Chapter 3(Graphs)

As the title suggests, section 3.1 simply outlines the basic definitions that the book will use when discussing graphs.

When we want to keep track of asymmetrical relationships in a graph, we call this a directed graph. Directed graphs keep track of which edges lead to which nodes, but the nodes are not interchangeable. Thus, just because you can go from Node A to Node B, you can not necessarily go from Node B to Node A.

Undirected graphs, by contrast, imply that you can go both directions fro one node to the other. So, if you can move from Node A to Node B, you must always be able to move from Node B back to Node A.

The section then moves to defining connectivity. Connectivity is the property in which every node in a graph has a path to any other node. Thus, the graph cannot have any segment of the graph that is “floating” (i.e. not connected).

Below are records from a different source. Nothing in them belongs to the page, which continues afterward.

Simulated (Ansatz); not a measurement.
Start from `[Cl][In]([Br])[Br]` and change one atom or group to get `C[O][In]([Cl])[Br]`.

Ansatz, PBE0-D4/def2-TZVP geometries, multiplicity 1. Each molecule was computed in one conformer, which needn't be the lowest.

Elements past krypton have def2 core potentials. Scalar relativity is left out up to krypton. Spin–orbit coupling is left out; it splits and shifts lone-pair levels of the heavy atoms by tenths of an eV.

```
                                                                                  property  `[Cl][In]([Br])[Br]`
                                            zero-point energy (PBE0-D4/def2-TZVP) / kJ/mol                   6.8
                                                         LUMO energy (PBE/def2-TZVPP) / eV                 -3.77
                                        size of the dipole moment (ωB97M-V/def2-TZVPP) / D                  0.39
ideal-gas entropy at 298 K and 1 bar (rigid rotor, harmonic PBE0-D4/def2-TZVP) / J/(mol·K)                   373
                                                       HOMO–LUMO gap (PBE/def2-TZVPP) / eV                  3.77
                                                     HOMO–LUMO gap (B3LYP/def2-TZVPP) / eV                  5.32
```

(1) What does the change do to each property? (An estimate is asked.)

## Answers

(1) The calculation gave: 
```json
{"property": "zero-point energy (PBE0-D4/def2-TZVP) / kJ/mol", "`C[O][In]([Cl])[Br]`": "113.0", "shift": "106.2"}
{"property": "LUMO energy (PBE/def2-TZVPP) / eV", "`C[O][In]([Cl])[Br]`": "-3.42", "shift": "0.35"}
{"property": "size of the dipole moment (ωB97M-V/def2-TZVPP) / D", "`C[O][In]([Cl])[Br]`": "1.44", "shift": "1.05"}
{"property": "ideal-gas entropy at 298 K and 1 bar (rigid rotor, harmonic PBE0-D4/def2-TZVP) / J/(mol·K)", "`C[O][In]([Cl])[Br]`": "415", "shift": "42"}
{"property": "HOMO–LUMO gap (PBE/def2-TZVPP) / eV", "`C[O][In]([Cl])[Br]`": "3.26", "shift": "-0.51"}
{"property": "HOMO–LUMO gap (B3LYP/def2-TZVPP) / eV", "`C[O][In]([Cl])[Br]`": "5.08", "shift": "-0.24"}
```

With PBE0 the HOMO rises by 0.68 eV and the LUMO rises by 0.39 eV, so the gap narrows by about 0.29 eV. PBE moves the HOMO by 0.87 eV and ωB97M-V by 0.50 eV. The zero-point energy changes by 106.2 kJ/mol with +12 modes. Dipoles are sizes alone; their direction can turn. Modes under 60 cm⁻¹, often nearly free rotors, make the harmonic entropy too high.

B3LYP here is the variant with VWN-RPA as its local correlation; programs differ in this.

The concept of connectivity is important for the last section, which talks about tree structures. Trees are graphs that are fully connected, do not contain a cycle, and have n - 1 edges (n is the number of nodes in the graph). This serves to protect the structure of the tree. By making it be fully connected, we ensure that we can access every datum in the tree. By making sure there are no cycles, and that there are only n - 1 connections, we ensure each datum in the tree only has a parent-child relationship.

Thus, we can then arrange any graph that follows these three requirements into a tree shape.